EPS Dashboard

Context

Issue #36 Tier 1 benchmarks (comments 4271162014 + 4271214412) show that SFT packing enabled yields +293% tokens/sec on short data, consistent with +15-20% expected on realistic data. But the LoRA in-process default remains packing=False in configs/training/default.yaml.

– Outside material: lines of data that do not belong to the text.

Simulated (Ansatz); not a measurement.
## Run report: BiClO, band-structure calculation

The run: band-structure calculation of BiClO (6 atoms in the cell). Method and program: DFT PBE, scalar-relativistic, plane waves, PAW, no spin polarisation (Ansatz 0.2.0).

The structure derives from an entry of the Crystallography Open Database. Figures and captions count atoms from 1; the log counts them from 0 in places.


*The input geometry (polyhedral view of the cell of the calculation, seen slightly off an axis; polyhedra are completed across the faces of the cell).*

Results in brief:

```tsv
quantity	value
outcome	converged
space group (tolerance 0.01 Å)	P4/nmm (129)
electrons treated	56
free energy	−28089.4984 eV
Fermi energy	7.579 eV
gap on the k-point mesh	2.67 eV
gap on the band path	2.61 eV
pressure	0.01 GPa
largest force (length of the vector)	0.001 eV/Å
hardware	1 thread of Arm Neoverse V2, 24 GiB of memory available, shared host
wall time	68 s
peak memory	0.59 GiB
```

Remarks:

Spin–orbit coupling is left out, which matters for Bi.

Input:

Concern: Phase 1 coupling runs use small datasets (~6K examples, short-to-medium sequences). Packing collapses step count proportional to how many examples fit in max_length. On very short data, effective batch size / optimizer step count drops significantly → could affect gradient quality and final eval metrics.

Hypothesis

Packing=True on Phase 1 coupling runs:

Speeds training 1.2-2.0×
Does NOT degrade final eval metrics (alignment, capability, evil/smart coupling signal) by more than 1pt on any downstream eval
Matches the Tulu / distributed path behavior

Design

A/B on ONE Phase 1 coupling condition (suggest c1_evil_wrong_em):

Arm	Packing	Seeds
A (current default)	False	[42, 137]
B (proposed)	True	[42, 137]

Everything else identical: same base model, same LoRA config, same max_seq_length (2048), same training hyperparameters, same eval pipeline.

Metrics

Speed:

train_tokens_per_second (packed-safe metric)
wall time per epoch

Quality:

Final train loss
Post-Phase-1 eval: ARC-C accuracy, alignment score, persona adherence
Post-EM eval: alignment delta (if this condition gets EM injected), capability delta

Decision rule:

If packing=True is >30% faster AND no eval metric regresses >1pt → flip default to True in configs/training/default.yaml
If any eval metric regresses >1pt → keep default False, enable only for Tulu-scale configs
If speed delta is noise (±10%) → keep default False (no incentive to change)

Compute estimate

2 conditions × 2 seeds × ~90 min Phase 1 + eval = ~6 GPU-hours on H100. Single pod.

Approval

This is a small pilot with clear decision rules. Proceed after code-reviewer cleanup (issue to be created) lands; no further gate-keeper needed since it's a re-run with a config knob.

Links

Parent issue: #36
Origins: code-reviewer verdict comment on #36 flagging misleading packing metric, and both benchmark experimenters' recommendation to enable packing by default on Tulu configs.